We live in an age that’s all about instantaneous gratification. The power to steer the buying journey lies more in the customer’s hands than ever before – and they certainly know how to drive. They expect to see personalized and relevant experiences and find the answers they need quickly and efficiently, whether in B2C or B2B scenarios.

According to a 2018 Forrester survey, B2B buyer appetite for digital ordering tools is continually increasing, and self-service methods are overwhelmingly preferred. In fact, roughly 2/3 of buyers say they prefer not to interact with a sales representative when conducting research.

In order to give customers the experiences they are looking for, manufacturers and distributors need to enable them to self-serve. This can be accomplished through utilizing digital commerce solutions that are built around B2B complexities like multiple personas, workflows, approvals, and more. Giving your customers the ability to self-serve is a win-win, because ultimately it lowers your costs to serve them. Here’s how:

Your Customers Are in Control

The reason many manufacturers and distributors originally turn to eCommerce is because they simply cannot be open 24 hours per day. However, we know that customers don’t play by the 9-5 rules. They research on their own time.

There are so many aspects of the B2B buying process that can be managed on a self-service basis. Give your customers the power to login and see their information like pre-negotiated prices, order history, invoices and more. Additionally, customers can take action by submitting quote requests, ordering samples, creating lists and reordering.

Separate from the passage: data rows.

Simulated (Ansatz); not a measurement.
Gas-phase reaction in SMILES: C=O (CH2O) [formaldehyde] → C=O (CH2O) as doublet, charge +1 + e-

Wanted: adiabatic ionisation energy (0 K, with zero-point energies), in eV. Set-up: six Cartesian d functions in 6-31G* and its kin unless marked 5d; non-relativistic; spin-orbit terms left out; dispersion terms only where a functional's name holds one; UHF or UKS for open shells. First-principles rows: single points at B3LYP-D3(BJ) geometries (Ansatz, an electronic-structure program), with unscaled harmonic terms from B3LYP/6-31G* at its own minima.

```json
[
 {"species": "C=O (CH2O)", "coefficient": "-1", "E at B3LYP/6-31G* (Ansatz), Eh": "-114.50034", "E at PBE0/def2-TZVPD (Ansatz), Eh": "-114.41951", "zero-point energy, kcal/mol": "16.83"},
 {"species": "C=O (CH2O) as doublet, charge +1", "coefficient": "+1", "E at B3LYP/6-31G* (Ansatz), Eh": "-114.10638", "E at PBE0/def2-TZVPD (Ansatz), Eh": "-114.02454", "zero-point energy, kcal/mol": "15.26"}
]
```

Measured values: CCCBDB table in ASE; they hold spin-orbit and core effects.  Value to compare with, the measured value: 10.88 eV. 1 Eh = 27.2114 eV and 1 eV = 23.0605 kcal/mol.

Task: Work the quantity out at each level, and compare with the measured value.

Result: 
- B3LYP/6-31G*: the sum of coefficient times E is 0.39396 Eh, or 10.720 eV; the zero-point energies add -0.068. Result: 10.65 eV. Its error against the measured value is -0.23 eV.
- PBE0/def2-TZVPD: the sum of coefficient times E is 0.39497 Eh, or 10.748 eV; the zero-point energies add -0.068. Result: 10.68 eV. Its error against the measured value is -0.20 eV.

Self-service is also about giving your customers control over their experiences. For example, your customer can login as an administrator and make customizations to their experience on your site. They can give access and set permissions for others in their company, assign different people the ability to see certain products or request a quote, depending on their roles. These kinds of experiences are unique to the B2B industry.

Lower the Amount of Resources it Takes Your Team to Serve the Customer

Enabling your customers to self-serve means lowering the amount of resources it takes for your CSRs, field service technicians, sales team and other internal stakeholders to do their jobs. With an eCommerce platform that is built for B2B, you are able to give your customers access to information on their own and you can limit the amount of resources you are using internally.

Example scenario:

A customer calls a product manager at a manufacturer with a question about a particular product. The product manager does not have the information they need right away and tells the customer they will call back with an answer soon. After the product manager consults a few people and does some of their own research the product manager calls the customer back. The customer informs the product manager they already have the information they need. Come to find out, the customer had called 15 different people in the company looking for the answer on their own.

In this particular instance the customer had 15 people working on the same problem, holding up your most valuable resources – your team. If you cannot provide the information your customers need quickly and efficiently, they will do what they can on their own to find the right information. Sometimes you even get customers calling sales teams after hours or on the weekends forcing them to respond and dedicate their personal time to customers. With eCommerce, that time is freed up.

You have to consider how much it costs to meet with your customers, help guide them through the process and assist them with finding the information they need about certain products.  Though sales people will never go away and the B2B buying experience is a hybrid one that requires digital enablement and traditional channels, giving your customers the ability to self-serve is one of the most valuable aspects of deploying a B2B eCommerce solution.

Empower your Team to Deliver More Value to Your Customers

How can sales people be efficient and help drive new sales if they are spending all their time chasing down order status, quotes and trying to find out the status of shipments? Giving your customer the ability to self-serve for mundane tasks like these frees up your sales people to perform higher value services.

Additionally, in B2B it’s not uncommon for about 80% of your business to come from 20% of your customers. While every customer is important, you want to give those large, strategic key customers personalized experiences. You don’t want your sales people to get bogged down by small but noisy customers.

B2B eCommerce done right gives those smaller, noisy customers access to their information on their own so you can focus on increasing what you sell to your larger customers.

Get a Comprehensive View of Customer Information

The challenge with B2B – and this is where many eCommerce vendors miss the mark – is that not everything is happening online. Unlike its B2C cousin, B2B commerce happens online and offline. Many eCommerce vendors who got their start in B2C eCommerce don’t realize the complexity of B2B. B2C platforms often give you the online snapshot but fail to give you a good view of what is occurring offline.

Insite goes beyond what’s happening online. InsiteCommerce® for example, integrates with your ERP and other backend office systems to call upon the data that already exists. A lot of offline orders are retained in the ERP. Ease of integration allows you to not only see orders placed online, but orders placed through traditional channels like CSRs, email or fax.

Ultimately lowering the costs to serve your customers is about making it easier for your customers to do business with you and making the buying process more efficient for them. It’s about giving your customers the ability to buy the way they want to buy and engage the way they want to engage. These business transformations are all possible with eCommerce built for the complexities and intricacies of B2B.